1. A client device, configured to:

produce beam- specific values of one or more beam locking parameters through beam training with two or more network nodes of a wireless network for locking beams to said two or more network nodes,

update stored values of said beam locking parameters in response to a trigger that comprises at least one of: a detected movement of the client device, and a detected rotation of the client device, to maintain readiness of beam locking to a target network node among said two or more network nodes, and

utilize the updated stored values of beam locking parameters that were stored for beam locking to said target network node to set up a communications connection with said target network node.

2. The client device of claim 1, configured to measure amounts of at least one of: detected movement of the client device, detected rotation of the client device; and configured to update stored values of said beam locking parameters as a response to the measured amount of at least one of detected movement or detected rotation of the client device exceeding a predetermined threshold.

3. The client device of claim 1 or 2, configured to perform said beam training with said target network node while maintaining a communications connection with another of said two or more network nodes.

4. The client device of claim 3, configured to perform said beam training simultaneously with maintaining said communications connection through use of a multiple beam capability of the client device.

5. The client device of claim 3 or 4, configured to perform said beam training interleaved in time with said communications connection.

6. The client device of any of claims 3 to 5, configured to perform said beam training according to a beam training command or schedule that the client device received from one of said two or more network nodes.

7. The client device of any of the preceding claims, configured to send to one of said two or more network nodes information descriptive of said stored values of beam locking parameters.

8. The client device of any of the preceding claims, comprising a position detector configured to detect movements of the client device for performing said updating of said stored values of said beam locking parameters to maintain readiness of beam locking to said target network node.
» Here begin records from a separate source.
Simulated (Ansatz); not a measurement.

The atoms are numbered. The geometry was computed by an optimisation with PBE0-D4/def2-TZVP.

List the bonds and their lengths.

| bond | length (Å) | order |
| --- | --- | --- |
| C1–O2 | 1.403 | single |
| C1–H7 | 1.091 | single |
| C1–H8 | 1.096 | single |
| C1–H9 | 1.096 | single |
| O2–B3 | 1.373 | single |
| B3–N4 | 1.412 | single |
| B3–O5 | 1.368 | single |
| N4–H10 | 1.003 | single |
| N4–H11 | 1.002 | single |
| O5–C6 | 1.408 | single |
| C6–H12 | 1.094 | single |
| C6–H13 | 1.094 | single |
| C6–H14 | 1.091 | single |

9. The client device of any of the preceding claims, comprising a rotation detector configured to detect rotations of the client device for performing said updating of said stored values of said beam locking parameters to maintain readiness of beam locking to said target network node.

10. The client device of any of the preceding claims, comprising a detector of at least one of: phases, strengths, angles of arrival of received signals; and configured to utilize readings given by said detector to detect at least one of: movements of the client device, rotations of the client device for performing said updating of said stored values of said beam locking parameters to maintain readiness of beam locking to said target network node.

11. A network device configured to operate as target network node, and configured to:

produce, through beam training with such a client device of a wireless network for which the network device is currently a target network node, values of one or more beam forming parameters,

update said stored values of beam forming parameters in preparation of a subsequent change to being a serving network node for said client device, and

utilize the updated stored values of beam forming parameters that were stored with respect to said client device, to set up a communications connection with said client device.

12. The network device of claim 11, configured to perform said beam training with said client device again after a predetermined time interval while the network device is still a target network node for said client device.

13. The network device of any of claims 11 or 12, configured to receive from said client device information descriptive of values of beam locking parameters that the client device stored, and to formulate said initial values of said beam forming parameters at least partly on the basis of such received information.

14. The network device of any of claims 11 to 13, configured to receive from the wireless network copies of payload data that another network device is to transmit to said client device and to transmit said copies of payload data to the client device in preparation for said subsequent change to being a serving network node for said client device.

15. A network device configured to operate as a serving network node, and configured to

receive, from a client device for which the network device is currently a serving network node, information descriptive of values of beam locking parameters that the client device stored for beam locking to an other network device that is currently a target network node for said client device, and

send to said client device and to said other network device a command to set up a communications connection with each other, based on said received information.

16. A method, comprising

producing in a client device beam- specific values of one or more beam locking parameters through beam training with two or more network nodes of a wireless network for locking beams to said two or more network nodes,

updating stored values of said beam locking parameters in response to a trigger that comprises at least one of: a detected movement of the client device, and a detected rotation of the client device, thus maintaining readiness of beam locking to a target network node among said two or more network nodes, and

utilizing the updated stored values of beam locking parameters that were stored for beam locking to said target network node to set up a communications connection with said target network node.

17. A method, comprising:

producing in a network device, through beam training with such a client device of a wireless network for which the network device is currently a target network node, values of one or more beam forming parameters,

updating said stored values of beam forming parameters in preparation of a subsequent change to being a serving network node for said client device, and utilizing the updated stored values of beam forming parameters that were stored with respect to said client device, to set up a communications connection with said client device.

18. A method, comprising

receiving in a network device, from a client device for which the network device is currently a serving network node, information descriptive of values of beam locking parameters that the client device stored for beam locking to an other network device that is currently a target network node for said client device, and

sending to said client device and to said other network device a command to set up a communications connection with each other, based on said received information.

19. A computer program comprising program code configured to perform a method according to any of claims 16, 17, or 18 when the computer program is executed on a computer.